Given that windows typically loads up around 3-4 GB from a fresh boot, we're looking at this computationally and graphically demanding title utilising around 6-7 GB at ultra settings. That's not a lot and it's nowhere near to saturating the system resources that are available (my current PC has 32 GB of RAM). For consoles (where memory is tight) and for PC systems where there are fewer memory and CPU/GPU resources available, it does make sense to optimise for data throughput from storage as opposed to having data in the system memory. But it doesn't make sense for systems where this isn't the case.

This is how things currently work... is this flow really improved with DirectStorage?

What we need is for game engines to scale to use the amount of RAM in a given system and, unfortunately from what I can tell, this isn't currently the case. In contrast, game engines are already very good at scaling to meet the available CPU and GPU resources and, with the advent of DirectStorage and SamplerFeedback, they will scale with the capabilities of the system storage. However, as I predicted, and as is obvious from looking at the block diagrams shown in the presentation, system RAM, the lynchpin of everything that happens on a gaming rig is left out of the equation.

DirectStorage doesn't bypass the RAM, leading to faster access to the GPU memory from storage like it does for both current generation consoles from Microsoft*. It just means that developers are able to continue to use system resources less optimally than they could be programming for because it's not optimal to operate on the edge of available resources**.
*Notably because neither console has system RAM, but that's a moot point as it's the principle of operation we're interested in here. Sony also has similar functionality in their hardware as well but it's not utilising this Microsoft API.
**In this scenario, the resource is the availability of data being pulled off of system storage for the game engine to process on the GPU. A miss of data in the memory will result in dropped frames or lower MIP levels being used (i.e. texture/asset LOD pop-in).
Despite providing no benefit for latency from storage to RAM, this API also then promotes utilisaiton of GPU resources to decompress the data. Yeah, sure, you're going to save on VRAM requirements (making Nvidia happy) but wasn't that already the point of SamplerFeedback?

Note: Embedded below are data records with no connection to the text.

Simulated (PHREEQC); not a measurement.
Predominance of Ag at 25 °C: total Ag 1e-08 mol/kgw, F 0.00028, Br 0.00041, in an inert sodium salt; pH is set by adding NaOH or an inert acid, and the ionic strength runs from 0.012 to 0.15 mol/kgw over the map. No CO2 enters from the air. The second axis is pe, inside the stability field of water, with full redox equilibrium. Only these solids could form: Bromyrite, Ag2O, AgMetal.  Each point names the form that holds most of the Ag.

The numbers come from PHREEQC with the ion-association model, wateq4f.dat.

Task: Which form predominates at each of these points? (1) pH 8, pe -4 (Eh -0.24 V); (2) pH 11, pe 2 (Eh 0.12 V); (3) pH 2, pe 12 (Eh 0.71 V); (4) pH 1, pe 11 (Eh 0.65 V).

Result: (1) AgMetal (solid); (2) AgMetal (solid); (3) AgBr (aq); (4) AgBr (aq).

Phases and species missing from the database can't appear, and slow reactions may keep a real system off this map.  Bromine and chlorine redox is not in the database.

So... basically everthing is the same except that decompression happens on the GPU, stealing limited graphics-displaying resources?

This is completely backwards to me. GPU resources are the most limited part of running any game - especially at higher resolutions where gaming is fantastically GPU-limited and extra CPU resources just don't matter at all. Look at any CPU/GPU scaling benchmarks (I'm linking the fantastic work done by Hardware Unboxed over at Techspot as one example and Tom's Hardware as another) and you will see that at lower resolutions, a better CPU will get you more fps but at 4K (and to some extent 1440p), you just need a bigger, faster GPU to push your fps higher... when upgrading your CPU will have basically no effect.

Are developers really saying that decompression on the CPU is holding back developing games with more detailed worlds? Then, how in the hell are gamers meant to see those more detailed worlds when their GPUs are losing performance per frame decompressing assets stored in their VRAM? Especially when we're talking about a there-and-back latency of around 500 ns* to the VRAM from the GPU core. This paradigm will really heavily affect the ability of GPUs to output higher framerates as decompression will impact not only the compute resources of a graphics card but also the available bandwidth to the VRAM on the card for assets that are actually in use in the current frame...
*2x ~250 ns and not including actual processing time!
We're already in situations where people are saying it's crazy to couple mid-to-high end GPUs with low-to-mid-range CPUs, with Geforce cards' CPU driver overheard issues compounding that fact. So it's likely that for any given system where the CPU is weak enough that decompressing data is an issue for a game engine, a weaker GPU will also be present. So that doesn't help. Are gamers meant to couple RX 6800 XTs with 4 core/8 thread CPUs now?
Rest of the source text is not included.